Ashley Gonzalez is suspended and still being paid while Houston police investigate a video that appears to show her using racist slurs and ranting about Black people. The Houston Police Department has placed the officer on relieved-of-duty status as Internal Affairs reviews the case.
Houston Police Officers Union President Doug Griffith said Gonzalez is scheduled to meet Friday with Chief J. Noe Diaz, who can keep her on relieved-of-duty status or terminate her employment. Griffith said she will be represented by a union attorney during the meeting.
The video, which was shared to Instagram Close Friends and then screen-recorded, appears to show Gonzalez making racist comments, including references to slavery and to her interactions with Black people during 911 calls. In one portion of the clip, she is heard saying she hated people. In another, she says calling someone a racial slur made her feel like she was back in the Marines.
Gonzalez joined HPD in January 2024 and is now described as a two-year veteran of the department. She previously spent four years in the U.S. Marines. A video on YouTube shows her being pinned by former HPD Chief Troy Finner, a detail that has added to the scrutiny surrounding her rise inside the department.
Griffith condemned the remarks in a statement on Monday as offensive and disturbing. He also said he was surprised that HPD’s background investigation and academy training did not catch the conduct before Gonzalez was hired. “This young lady has tarnished the badge for many other officers,” Jim Willis said.
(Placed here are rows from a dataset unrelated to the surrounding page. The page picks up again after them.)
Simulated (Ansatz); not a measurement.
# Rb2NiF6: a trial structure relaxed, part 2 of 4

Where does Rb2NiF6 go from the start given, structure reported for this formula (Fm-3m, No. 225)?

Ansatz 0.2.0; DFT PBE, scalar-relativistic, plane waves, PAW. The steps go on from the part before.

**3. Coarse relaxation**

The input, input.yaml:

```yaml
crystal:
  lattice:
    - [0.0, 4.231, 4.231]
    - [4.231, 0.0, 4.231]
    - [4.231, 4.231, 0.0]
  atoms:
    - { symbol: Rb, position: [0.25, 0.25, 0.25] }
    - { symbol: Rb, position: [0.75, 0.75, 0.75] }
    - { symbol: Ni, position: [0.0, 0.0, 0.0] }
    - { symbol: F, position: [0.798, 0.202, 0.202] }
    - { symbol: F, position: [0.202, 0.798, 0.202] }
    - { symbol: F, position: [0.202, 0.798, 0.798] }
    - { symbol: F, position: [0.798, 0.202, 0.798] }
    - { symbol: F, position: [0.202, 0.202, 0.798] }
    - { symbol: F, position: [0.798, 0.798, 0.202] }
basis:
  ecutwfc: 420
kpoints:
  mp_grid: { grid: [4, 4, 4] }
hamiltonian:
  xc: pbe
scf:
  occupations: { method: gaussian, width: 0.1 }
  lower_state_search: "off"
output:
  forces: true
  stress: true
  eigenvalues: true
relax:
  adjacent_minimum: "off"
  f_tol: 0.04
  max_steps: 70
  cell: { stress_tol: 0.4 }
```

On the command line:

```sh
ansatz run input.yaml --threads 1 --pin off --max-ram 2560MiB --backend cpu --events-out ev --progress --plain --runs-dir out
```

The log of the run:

The controversy has quickly moved beyond discipline. Houston City Councilmember Alejandra Salinas said HPD should examine whether any prior arrest, report or testimony involving Gonzalez may have been affected by racial bias. “There is no place for this kind of racism in our city or in law enforcement, and we must not tolerate it,” Salinas said. Councilmember Amy Peck said Thursday that she is confident that once the facts are fully established, the chief will take swift and appropriate action.
The Harris County District Attorney’s Office said the video has not triggered a review of Gonzalez’s arrests that led to charges. That leaves HPD’s internal process as the central test for the department, which is weighing whether one officer’s off-duty conduct should carry consequences for her career and for the cases tied to her name.
For now, Gonzalez remains on the payroll while investigators look deeper and the chief prepares to make a call on Friday. The question is no longer whether the video caused damage. It did. The question is whether HPD will treat that damage as disqualifying.